Voting Agreement. Under the Stockholders Agreement, our Principal Stockholders have agreed to take all necessary action, including casting all votes to which such existing owners are entitled to cast at any annual or special meeting of stockholders, so as to ensure that the composition of our board of directors and its committees complies with (and includes all of the nominees in accordance with) the provisions of the Stockholders Agreement related to the composition of our board of directors, which are discussed under the section titled Board of Directors and Corporate Governance—Composition of the Board.
Silver Lake Sumeru Approvals. Under the Stockholders Agreement and subject to our amended and restated certificate of incorporation and amended and restated bylaws, and applicable law, certain actions required the approval of our board of directors, including the affirmative vote of at least two Silver Lake Sumeru directors. These approval rights terminated upon the completion of the March 2019 Offering.
Registration Rights Agreement
We are party to an Amended and Restated Registration Rights Agreement with our Principal Stockholders, dated as of October 27, 2016, or the Registration Rights Agreement. Under the Registration Rights Agreement our Principal Stockholders are entitled to rights with respect to the registration of their shares under the Securities Act. We will pay the registration expenses (other than underwriting discounts and commissions and stock transfer taxes) of the holders of the shares registered pursuant to the registrations described below.
Following the March 2019 Offering, Silver Lake Sumeru no longer owns shares of our common stock and is not entitled to registration rights. Iconiq, Ms. Tucker and Mr. Spanicciati will be entitled to certain S-3 registration rights on one or more occasions. In addition, if we or a Principal Stockholder proposes to register the offer and sale of our capital stock under the Securities Act, the other Principal Stockholders will be entitled to certain piggyback registration rights allowing the holders to include their shares in such registration, subject to certain marketing and other limitations set forth in the registration rights agreement. On November 13, 2017, we filed a shelf registration statement on Form S-3 for the sale of 33,738,329 shares of our common stock then held by our Principal Stockholders and for the sale of up $100,000,000 of any combination of our common stock, preferred stock, depositary shares, debt securities, warrants, subscription rights and units. This registration statement was declared effective by the SEC on November 17, 2017.

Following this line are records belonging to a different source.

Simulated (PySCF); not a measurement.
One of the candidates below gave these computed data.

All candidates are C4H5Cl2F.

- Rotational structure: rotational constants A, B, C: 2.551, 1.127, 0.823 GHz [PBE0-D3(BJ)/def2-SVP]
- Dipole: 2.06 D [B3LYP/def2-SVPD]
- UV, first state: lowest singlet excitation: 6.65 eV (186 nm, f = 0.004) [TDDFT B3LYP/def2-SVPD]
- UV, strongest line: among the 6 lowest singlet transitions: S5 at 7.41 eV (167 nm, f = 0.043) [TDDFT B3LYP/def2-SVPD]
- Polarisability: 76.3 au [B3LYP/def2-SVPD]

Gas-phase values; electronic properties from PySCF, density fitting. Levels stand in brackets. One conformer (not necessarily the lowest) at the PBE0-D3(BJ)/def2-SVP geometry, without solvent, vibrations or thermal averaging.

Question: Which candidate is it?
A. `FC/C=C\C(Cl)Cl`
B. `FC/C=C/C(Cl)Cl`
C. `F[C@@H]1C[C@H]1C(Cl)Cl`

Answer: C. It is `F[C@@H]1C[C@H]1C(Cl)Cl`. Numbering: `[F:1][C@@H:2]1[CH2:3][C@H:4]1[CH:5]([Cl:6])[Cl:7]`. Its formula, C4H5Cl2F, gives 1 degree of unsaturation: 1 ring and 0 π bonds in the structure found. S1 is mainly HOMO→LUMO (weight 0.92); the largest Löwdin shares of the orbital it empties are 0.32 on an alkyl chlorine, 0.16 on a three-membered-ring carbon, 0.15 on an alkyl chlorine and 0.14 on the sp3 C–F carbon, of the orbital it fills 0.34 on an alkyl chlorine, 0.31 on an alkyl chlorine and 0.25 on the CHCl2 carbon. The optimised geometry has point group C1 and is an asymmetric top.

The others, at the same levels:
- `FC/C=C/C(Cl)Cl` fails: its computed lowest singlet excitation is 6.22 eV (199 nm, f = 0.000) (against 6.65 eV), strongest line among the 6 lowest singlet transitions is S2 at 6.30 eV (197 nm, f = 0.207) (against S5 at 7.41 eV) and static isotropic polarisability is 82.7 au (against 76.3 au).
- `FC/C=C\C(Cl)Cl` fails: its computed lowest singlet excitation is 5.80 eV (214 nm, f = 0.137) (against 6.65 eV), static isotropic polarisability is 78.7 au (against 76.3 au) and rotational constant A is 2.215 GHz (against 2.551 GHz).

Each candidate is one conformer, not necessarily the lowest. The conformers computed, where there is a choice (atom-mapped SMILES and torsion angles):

The registration rights described above apply to (i) shares of our common stock held by our Principal Stockholders and their respective affiliates, and (ii) any of our capital stock (or that of our subsidiaries) issued or issuable with respect to the common stock described in clause (i) with respect to any dividend, distribution, recapitalization, reorganization, or certain other corporate transactions, or Registrable Securities. These registration rights are also for the benefit of any subsequent holder of Registrable Securities; provided that any particular securities will cease to be Registrable Securities when they have been sold in a registered public offering, sold in compliance with Rule 144 of the Securities Act or repurchased by us or our subsidiaries. In addition, with the consent of the company and holders of a majority of Registrable Securities, any Registrable Securities held by a person will cease to be Registrable Securities if they can be sold without limitation under Rule 144 of the Securities Act.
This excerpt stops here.